As Ron said, I use the Petruzella text from McGraw-Hill ISBN# 0078298520 and the companion lab manual by the same author ISBN#0073010103. With the lab manual you will get the LogixPro simulator software and that is invaluable for learning PLCs, especially AB. As for the Dunning text, I have a copy of it and did not find it comprehensive enough for my classes. The Petruzella text is a little short in the analog area as are most, but dose an acceptable job of introducing some of the basics. I believe you will find that the available commercial texts are all going to lack the specific module info you are seeking, and that is especially true of the "smart" ones. There are just to many these days and to many variations of those. To cover them all to any depth in a text would not be practical. If you are studying the NT4, your instructor should be providing you with extra handouts specific to that module. If not, you can go to the AB site and get the manual yourself as Ron pointed out.

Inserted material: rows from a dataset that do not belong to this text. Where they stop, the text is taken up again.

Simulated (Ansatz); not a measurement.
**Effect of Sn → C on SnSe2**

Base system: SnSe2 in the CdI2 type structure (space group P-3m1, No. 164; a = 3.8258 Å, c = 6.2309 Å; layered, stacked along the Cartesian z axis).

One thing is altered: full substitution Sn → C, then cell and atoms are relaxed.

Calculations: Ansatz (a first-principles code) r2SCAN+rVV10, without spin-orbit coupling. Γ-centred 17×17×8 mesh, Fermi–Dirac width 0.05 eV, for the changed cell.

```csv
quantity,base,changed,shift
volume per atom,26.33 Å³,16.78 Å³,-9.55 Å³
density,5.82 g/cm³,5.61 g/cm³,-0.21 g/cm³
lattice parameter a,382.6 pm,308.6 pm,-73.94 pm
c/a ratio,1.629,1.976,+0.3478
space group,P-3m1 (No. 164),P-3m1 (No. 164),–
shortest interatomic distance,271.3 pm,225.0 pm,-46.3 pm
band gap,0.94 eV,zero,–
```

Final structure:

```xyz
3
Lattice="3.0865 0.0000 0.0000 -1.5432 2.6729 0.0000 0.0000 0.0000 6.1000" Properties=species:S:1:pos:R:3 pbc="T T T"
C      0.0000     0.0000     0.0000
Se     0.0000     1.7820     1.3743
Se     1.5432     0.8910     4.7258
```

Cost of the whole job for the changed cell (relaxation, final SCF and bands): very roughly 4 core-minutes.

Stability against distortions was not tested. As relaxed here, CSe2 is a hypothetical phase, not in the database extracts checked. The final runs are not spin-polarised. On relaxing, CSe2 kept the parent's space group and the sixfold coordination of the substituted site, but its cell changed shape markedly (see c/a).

You might also check http://catalogs.mhhe.com/mhhe/viewP...isbn=0078298520 for more information on obtaining the Petruzella text, or you can use the ISBN number and get the book from Amazon.com or other book retailer. Often they will sell these books at less cost than a campus bookstore will.
If you need more info from me, just ask, I will be glad to try and help you out. There are many here on this site that will be glad to help get you started out right.